Hussey fifty in vain as Thunder lose again
Brisbane Heat 5 for 165 (Lynn 56, Nannes 3-21) beat Sydney Thunder 117 (Hussey 60, Gannon 4-10) by 48 runs
Scorecard and ball-by-ball details
Again Michael Hussey played superbly, again his team-mates crumbled around him and Sydney Thunder lost their 18th consecutive match.
The entire match was all too predictable. Brisbane Heat spluttered again with the bat and it took another remarkable innings from Chris Lynn and powerful cameos from Daniel Christian and Ben Cutting to set up the winning total.
Heat were 3 for 57, one delivery into the 12th over, after winning the toss and electing to bat. Craig Kieswetter, Luke Pomersbach and Peter Forrest all fell within the first eight overs and Lynn and Christian had faced 19 balls without a boundary before Christian broke the shackles with a huge six to the long-off boundary off Chris Tremain.
From there anything pitched up went over the fence as Christian, Lynn and Cutting struck 11 sixes between them and Heat scored 109 runs from the last 54 balls of the innings.

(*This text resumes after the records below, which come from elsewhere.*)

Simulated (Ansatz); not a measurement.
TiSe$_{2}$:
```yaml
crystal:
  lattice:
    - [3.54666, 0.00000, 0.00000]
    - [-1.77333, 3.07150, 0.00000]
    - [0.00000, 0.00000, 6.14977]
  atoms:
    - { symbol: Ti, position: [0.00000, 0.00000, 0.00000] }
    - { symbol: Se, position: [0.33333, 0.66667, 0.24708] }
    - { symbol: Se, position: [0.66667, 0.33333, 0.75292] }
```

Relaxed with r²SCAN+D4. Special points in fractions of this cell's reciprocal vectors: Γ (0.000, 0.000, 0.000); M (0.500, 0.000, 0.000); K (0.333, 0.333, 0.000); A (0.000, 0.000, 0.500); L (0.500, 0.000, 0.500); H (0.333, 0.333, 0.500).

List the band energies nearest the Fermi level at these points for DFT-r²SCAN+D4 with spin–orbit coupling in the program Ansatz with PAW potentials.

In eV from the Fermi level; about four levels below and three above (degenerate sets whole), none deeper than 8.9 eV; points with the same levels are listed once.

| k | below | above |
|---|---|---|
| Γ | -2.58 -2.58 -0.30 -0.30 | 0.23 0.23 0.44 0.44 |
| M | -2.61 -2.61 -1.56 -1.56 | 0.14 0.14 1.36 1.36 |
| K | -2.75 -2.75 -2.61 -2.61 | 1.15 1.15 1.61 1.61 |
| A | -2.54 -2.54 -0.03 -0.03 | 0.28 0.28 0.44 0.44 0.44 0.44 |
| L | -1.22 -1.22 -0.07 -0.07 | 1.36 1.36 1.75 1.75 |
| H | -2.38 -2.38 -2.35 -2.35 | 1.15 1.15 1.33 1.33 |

Tremain and Ajantha Mendis were the two bowlers who were mauled as their eight overs combined cost 94 runs. Lynn's power hitting was both exceptional and unsurprising. He was the only man to hit Dirk Nannes for six. Nannes got his revenge removing Lynn in the 18th over to finish with 3 for 21 from his impressive spell.
Cutting again proved his worth as a lower-order batsman striking two powerful sixes in the last two overs to tick the total beyond 160.
Despite Hussey's best efforts, Thunder never got close to the target. The Thunder captain put on another masterclass compiling 60 off 37 balls and looked in total command throughout. But he got no support whatsoever from his team-mates. Usman Khawaja was the only other batsman to reach double figures, but he found the boundary just once in his run-a-ball 22.
Hussey fell in the 16th over desperate to find the rope. Cameron Gannon was the first bowler he happened to mis-hit. Gannon picked up three wickets in the over and finished with remarkable figures of 4 for 10.